Plan ahead!  Your child’s first day of school can be full of emotion and stress, so check your camera is charged, choose the location and any props you need the day befor

Location, location, location. Natural light is preferable to a flash so, weather permitting, choose somewhere outside. Avoid cluttered backgrounds – the simpler and ‘cleaner’ it is, the more your child(ren) will stand out in the image. It’s also fun to repeat this photo every year, so select a location that will work each time. In front of a closed front door is usually great for light, framing, convenience, simplicity AND you can also measure their growth each year against the doorknob  

Avoid direct sunlight on their faces as it will make them squint. Choose a shadier spot like a doorway. Under a tree, facing into the light is another option, but make sure there is no dappled light falling onto their faces   

What if it’s raining? Choose a ‘naturally light’ room in your house with large windows, like a conservatory. Or open the front door, but ensure the light falls onto their faces. If they are standing directly in front of the light source, their faces are likely to come out dark 

Camera settings – Unless you know your way around your camera, keep it simple. Set it to automatic mode and turn off the flash. If photographing indoors and the shots are coming up dark, increase the ISO setting up to 800 or 1,600. Use the flash as a last resort  

All ready? Before you pick up the camera, ensure the kids are ready – hair brushed, coat blazer on, socks pulled up (or down!). Children have short attention spans when it comes to photos, so you have to be quick!
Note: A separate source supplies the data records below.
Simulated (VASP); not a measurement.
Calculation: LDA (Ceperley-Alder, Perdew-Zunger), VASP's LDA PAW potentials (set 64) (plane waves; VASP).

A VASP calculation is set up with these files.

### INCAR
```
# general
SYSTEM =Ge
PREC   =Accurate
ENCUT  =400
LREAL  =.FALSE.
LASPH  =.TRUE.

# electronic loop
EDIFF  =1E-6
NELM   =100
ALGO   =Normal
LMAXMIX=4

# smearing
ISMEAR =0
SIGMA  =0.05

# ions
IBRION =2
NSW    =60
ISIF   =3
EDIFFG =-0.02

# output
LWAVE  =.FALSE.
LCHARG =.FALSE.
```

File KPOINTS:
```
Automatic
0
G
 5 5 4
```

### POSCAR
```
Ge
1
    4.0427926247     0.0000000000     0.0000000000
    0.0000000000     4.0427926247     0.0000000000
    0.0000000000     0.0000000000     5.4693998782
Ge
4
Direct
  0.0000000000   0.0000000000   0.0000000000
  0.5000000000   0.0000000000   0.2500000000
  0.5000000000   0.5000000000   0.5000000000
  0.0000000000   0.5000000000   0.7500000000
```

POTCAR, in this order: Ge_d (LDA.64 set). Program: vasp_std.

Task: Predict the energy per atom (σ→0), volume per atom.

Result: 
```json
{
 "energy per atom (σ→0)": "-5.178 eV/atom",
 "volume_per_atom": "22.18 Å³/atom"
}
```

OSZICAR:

Props.  It’s fun to include their school bag or lunchbox, but you could try a favourite teddy, or get them to write their name and the date on a piece of paper  

Strike a pose. Don’t ask them to smile as you’ll get their ‘photo face’. Instead have a few jokes up your sleeve that will make them laugh. Loo humour almost always works! Try a wig or a whoopee cushion if that doesn’t work

Include siblings in some of the photos for a nice family feel

Don’t panic if it goes wrong. If emotions are too high and everything is rushed, just try again the following day week. When you look back on the photos, you won’t notice it wasn’t on the day itself.